15th August 2018, 2 min read

Fast strongly universal 64-bit hashing everywhere!

In software, hashing is the process of taking a value and mapping it to a random-looking value. Suppose you are given 64-bit integers (a long in Java). You might want to “hash” these integers to other 64-bit values.

There are many good ways to achieve this result, but let me add some constraints:

The hashing should be strongly universal, also called pairwise independent. This means that if h is a hash function picked at random, then you want the knowledge that h(x)=y for some x and some y, to give you absolutely no information about the value of h(x') for x' distinct from x. That’s not, as it appears, a security/cryptography issue, but more of a useful constraint for probabilistic algorithms. Indeed, there are many “probabilistic” algorithms that require different, and “independent”, hash functions. You want to be absolutely sure that your hash functions are unrelated. Strong universality is not perfect independence, but it is pretty good in practice.
You don’t want to have large look-up tables occupying your cache.
You want to code that works efficiently in most programming languages (including, say, Java).

My proposal is as follows. Instead of trying to hash the 64-bit values to other 64-bit values directly, we can hash them to 32-bit values. If you repeat twice (using two different hash functions), you get the 64-bit result you seek. All that is needed per hash function are three 64-bit values chosen at random, and then two multiplications, two additions and a single shift. The two multiplications are faster than they appear because they can be executed simultaneously as there is no data dependency. Two get a full 64-bit output, you thus need four multiplications.

// in Java, long is 64-bit, int 32-bit

long a,b,c; // randomly assigned 64-bit values

int hash32(long x) {
  int low = (int)x;
  int high = (int)(x >>> 32);
  return (int)((a * low + b * high + c) >>> 32);
}

How fast is it? We can try to compare it against a standard bit-mixing function:

long murmur64(long h) {
  h ^= h >>> 33;
  h *= 0xff51afd7ed558ccdL;
  h ^= h >>> 33;
  h *= 0xc4ceb9fe1a85ec53L;
  h ^= h >>> 33;
  return h;
}

This bit-mixing function is “obviously” faster. It has half the number of multiplications, and none of the additions. However, in my tests, the difference is less than you might expect (only about 50%). Moreover if you do need two 32-bit hash values, the 64-bit mixing function loses much of its edge and is only about 25% faster.

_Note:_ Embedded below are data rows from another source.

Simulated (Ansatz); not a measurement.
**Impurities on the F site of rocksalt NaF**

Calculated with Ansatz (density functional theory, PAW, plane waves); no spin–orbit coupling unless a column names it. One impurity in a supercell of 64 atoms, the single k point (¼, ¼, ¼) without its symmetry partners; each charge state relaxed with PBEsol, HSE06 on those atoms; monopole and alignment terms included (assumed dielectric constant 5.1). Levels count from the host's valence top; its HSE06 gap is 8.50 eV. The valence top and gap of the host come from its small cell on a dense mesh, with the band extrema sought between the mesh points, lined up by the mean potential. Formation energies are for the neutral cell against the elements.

My code is available so you can run your own Java benchmark.

How do I know that this hashing function is, indeed, strongly universal? We wrote a paper about it: Strongly universal string hashing is fast. At the time, we were interested in hashing strings. The trick is to view a 64-bit word as a string of two 32-bit words. We could extend the same trick to 128-bit inputs or, indeed, inputs of any length.